You will have heard of the Ring of Fire – the northern Ontario’s hot prospect mining area improbably named after a 1960s Johnny Cash song.

It’s been flagged as a hot prospect mining area for nearly 20 years, but has faced headwinds. The area is Indigenous traditional territory, remote, roadless, and globally important for peatlands/wetlands that are an irreplaceable carbon sink.

These days, Ring of Fire development is receiving some enthusiastic promotion, especially by Ontario Premier Doug Ford. His government has been busy eliminating provincial environmental law barriers, moving to make the Ring of Fire a “special economic zone” and pushing federal support for roads, transmission lines and expedited mining approvals.

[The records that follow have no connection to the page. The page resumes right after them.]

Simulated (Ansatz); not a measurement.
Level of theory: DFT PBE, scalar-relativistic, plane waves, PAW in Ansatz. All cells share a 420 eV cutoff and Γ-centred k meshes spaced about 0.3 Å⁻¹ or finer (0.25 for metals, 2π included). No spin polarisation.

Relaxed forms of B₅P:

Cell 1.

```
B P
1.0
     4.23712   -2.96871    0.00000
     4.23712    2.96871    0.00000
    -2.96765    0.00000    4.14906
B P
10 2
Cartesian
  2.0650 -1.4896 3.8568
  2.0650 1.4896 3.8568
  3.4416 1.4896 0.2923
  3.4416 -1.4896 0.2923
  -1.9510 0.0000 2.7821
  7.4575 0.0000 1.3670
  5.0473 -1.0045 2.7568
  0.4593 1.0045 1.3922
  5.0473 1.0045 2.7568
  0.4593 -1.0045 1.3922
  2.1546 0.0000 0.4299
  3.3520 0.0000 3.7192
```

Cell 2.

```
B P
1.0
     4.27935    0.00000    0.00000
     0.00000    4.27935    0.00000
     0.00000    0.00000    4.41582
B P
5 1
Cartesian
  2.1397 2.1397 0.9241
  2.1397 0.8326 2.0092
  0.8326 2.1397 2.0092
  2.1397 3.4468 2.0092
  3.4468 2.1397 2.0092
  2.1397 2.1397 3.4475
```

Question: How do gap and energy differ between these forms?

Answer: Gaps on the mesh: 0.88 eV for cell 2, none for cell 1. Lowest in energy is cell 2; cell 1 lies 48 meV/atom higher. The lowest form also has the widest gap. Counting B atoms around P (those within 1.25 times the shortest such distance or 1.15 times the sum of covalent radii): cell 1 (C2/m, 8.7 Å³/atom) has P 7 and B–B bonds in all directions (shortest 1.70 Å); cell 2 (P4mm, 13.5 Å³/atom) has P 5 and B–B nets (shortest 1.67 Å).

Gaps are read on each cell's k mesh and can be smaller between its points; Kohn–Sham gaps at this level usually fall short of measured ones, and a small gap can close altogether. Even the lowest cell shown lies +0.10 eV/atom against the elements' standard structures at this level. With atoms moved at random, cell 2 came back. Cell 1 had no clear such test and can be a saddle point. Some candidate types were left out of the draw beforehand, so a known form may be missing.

Despite all the hurry-up moves, however, the extent and timing of any Ring of Fire mining remains anyone’s guess. No mine proposals are currently on the table and while proposed community and mining access roads are well advanced in the assessment process, completed roads are not expected for another decade or more. Mining will follow, if it happens at all.

Maybe speedy approvals will shorten the time frame a little. Or maybe neglect of social and environmental side-effects and breezy attention to Indigenous rights will spur court actions and other resistance to slow it all down.

In any event, there has been and remains time for the quite different approach that has been quietly underway in an extraordinary regional assessment in the Ring of Fire area itself.

Since January, fifteen First Nations communities in the Ring of Fire area – the people most likely to be affected by Ring of Fire development’s positive and adverse effects and legacies – have been working in partnership with the Impact Assessment Agency of Canada to identify the future they want, how to make change in that direction more likely and how to avoid undesirable change.

The work is guided by a ground-breaking Terms of Reference, negotiated by the partners. Essentially it sets out basic regional priorities and uses them to evaluate scenarios of possible regional futures.

The scenarios will depict what could come with mining and other induced development and what may be the legacies, good and bad, when mining ends. Particular scenarios will present the cumulative and overall consequences of no, low, medium or high intensity industrial development, looking ahead perhaps 10, 30, 70 and 150 years (seven generations).

These are possibilities, not predictions. They will provide a base for forward-looking understandings that will help the communities individually and together to see what to encourage or protect now, what opportunities to exploit, what dangers to prevent or prepare for, what capacities to build, what issues to anticipate, and what governance structures will be needed to deal with them.

That’s not what we usually do. More often we proceed project by project, considering their effects one-by-one. And in times of economic panic, we dispense even with that.

The Ring of Fire Regional Assessment is demonstrating a much more promising route to better futures.


SERS professor Bob Gibson acts as an occasional outside advisor to the Ring of Fire Regional Assessment partners, especially on scenarios for more sustainable futures. He ranks the regional assessment among the top ten exemplary steps in assessment and sustainability in his experience over the past 50 years.


The Terms of Reference for the Regional Assessment in the Ring of Fire Area, prepared the the Regional Assessment Working Group can be found on the Impact Assessment Agency of Canada website.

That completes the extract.